A. Nony Mouse wrote:What's bullshit about wanting to spend a week with your family when your sister's getting married? Especially if your family makes a big deal out of ceremonies like this, and if the family's hosting a bunch of people, maybe you do want to help out. I get if you don't think it's a good reason to miss your SA (I can't comment on that), but that doesn't make it a bullshit thing to want to do. If you're suggesting the OP is lazy or self-indulgent or something for wanting to take the week off for this, that's just plain sad.
The OP's original question cannot be answered in a vacuum. Of course it's reasonable to *want* to go home for a week for your sister's wedding. The question of whether that *want* is reasonable in light of being an SA at a NYC firm requires an entirely different answer, because OP is going to get paid $3,500 per week to pretend to be a lawyer and interview for the position.
I think my reaction--that it's complete bullshit to go home for three extra days to "help set up for the wedding"--is a reaction that some partners would have.
In fact, I think the disagreement in this thread is indicative of how partners would think of the situation. Some wouldn't notice at all, some will notice but not care, and some will notice and have a pretty strong opinion about it. The chance of risking the latter scenario is why I think it's a bad idea.

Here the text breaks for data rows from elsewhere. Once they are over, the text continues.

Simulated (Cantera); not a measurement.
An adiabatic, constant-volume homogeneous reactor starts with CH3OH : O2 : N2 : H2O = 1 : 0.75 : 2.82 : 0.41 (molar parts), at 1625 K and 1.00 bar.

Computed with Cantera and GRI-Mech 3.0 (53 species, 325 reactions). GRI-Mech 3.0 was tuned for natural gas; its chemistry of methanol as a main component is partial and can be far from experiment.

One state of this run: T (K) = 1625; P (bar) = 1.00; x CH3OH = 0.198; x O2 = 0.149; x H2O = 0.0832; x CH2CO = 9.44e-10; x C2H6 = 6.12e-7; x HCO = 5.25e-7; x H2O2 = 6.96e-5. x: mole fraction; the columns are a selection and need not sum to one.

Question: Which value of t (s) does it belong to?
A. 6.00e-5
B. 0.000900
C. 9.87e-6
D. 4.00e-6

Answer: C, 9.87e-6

Last point: if you can summarize most of the advice on this forum, it's to be as risk-averse as possible. Study for the LSAT as long as you need, retake, get into the best school possible, get scholarships, here's how to 1L, here's how to go through OCI, here's how to dress, here's how to interview, here's
How to Pass the Bar Exam, here are some safe pieces of advice on your career, etc. Taking an entire week off for work falls contrary to this general pattern and, at a minimum, creates the risk that it is something partners discuss when they hand out offers. Given that I got no-offered, I would never, ever, recommend that someone voluntarily create that seed of doubt for themselves.